I sometimes wonder where the best place to live in Thailand is in terms of the potential for the best birding. Chiang Mai is an obvious candidate with a wide variety of forest types and wetlands but my recent 6 day trip in Petchaburi with a group of birders from South Wales produced a wide variety of great birds, raising the possibility that this could be the Thai province with the widest variety of bird species. Some of our highlights included 5 species of Broadbill, 44 species of shorebird including 3 Spoon-billed Sandpipers & 450+ Asian Dowitchers, 21 species of raptor including 2 male Pied Harriers, Great Hornbill, 2 species of Trogon, Blue Pitta, amazing views of Pallas’s Grasshopper Warbler, Siberian Rubythroat, 4 Baillon’s Crakes, Red-bearded Bee-eater and many more.
Pak Thale/Laem Pak Bia
This wetland site always delivers the goods and has to be a candidate for the best shorebird site in the world. We started our trip with wonderful views of 3 Spoon-billed Sandpipers, one of the main targets for the group, and picked out 4 Far Eastern Curlews from a vast flock of Eurasian Curlews and we saw the 2 Common Shelducks currently residing at Pak Thale. We also found at least 77 Nordmann’s Greenshank and a single Long-billed Dowitcher adding Pied Avocet, Terek Sandpiper, Greater Sand Plover and Dunlin (rare in Thailand) to our growing wader list. Out on the sand spit we enjoyed the beautiful Malaysian Plover before debating whether White-faced Plover should be treated as a full species – we saw a pair of these attractive waders. Also present were Pallas’s Gull, Heuglin’s Gull and a mystery gull which may be heuglini or barabensis pending further debate, either way it is a very interesting record for Thailand. A total of 5 Chinese Egrets were also seen.

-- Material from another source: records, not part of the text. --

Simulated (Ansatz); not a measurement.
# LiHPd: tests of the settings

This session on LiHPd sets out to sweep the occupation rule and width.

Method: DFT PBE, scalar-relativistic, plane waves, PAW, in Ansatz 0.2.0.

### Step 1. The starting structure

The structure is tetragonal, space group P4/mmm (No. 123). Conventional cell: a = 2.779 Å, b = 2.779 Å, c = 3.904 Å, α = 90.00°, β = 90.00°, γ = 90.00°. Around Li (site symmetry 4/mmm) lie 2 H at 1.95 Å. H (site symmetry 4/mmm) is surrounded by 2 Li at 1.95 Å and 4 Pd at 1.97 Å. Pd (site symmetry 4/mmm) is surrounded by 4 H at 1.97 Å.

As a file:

heuglini or barabensis? it certainly looked different from the regular taimyrensis on the sand spit – photo by Nick Upton
Very close views of Indian Nightjar at the King’s Project was a real highlight too and more than 200 White-shouldered Starlings flew past on their way to roost in the mangroves while some nearby freshwater pools gave us a prolonged sighting of 2 young Baillon’s Crakes and a male Spot-breasted Woodpecker in some nearby trees.
Kaeng Krachan National Park
We had some truly spectacular birding here with most people in the group saying that one morning in particular was perhaps the best morning of birding they had ever experienced. Certainly I had trouble remembering a more amazing morning at Kaeng Krachan starting with Great Slaty Woodpecker, Heart Spotted Woodpecker, Great Hornbill and Black-thighed Falconet before encountering a flock containing Orange-breasted Trogon, Silver-breasted Broadbill, Banded Broadbill, Buff-rumped Woodpecker and even a Tickell’s Brown Hornbill. We even found Red-bearded and Blue-bearded Bee-eaters in the same tree near stream 2 which was very unusual with Red-bearded usually being confined to the higher ground at KK. We managed to use call playback to lure in a pair of fabulous Black-and-yellow Broadbills and a male Streak-breasted Woodpecker before finishing the morning with everyone obtaining great views of a stunning male Blue Pitta.
Banded Broadbill – photo by Nick Upton
Over the next couple of days we found a pair of Black-and-red Broadbills, Violet Cuckoo, Sultan Tit, Asian Drongo Cuckoo, Grey-headed Woodpecker as well as many commoner species.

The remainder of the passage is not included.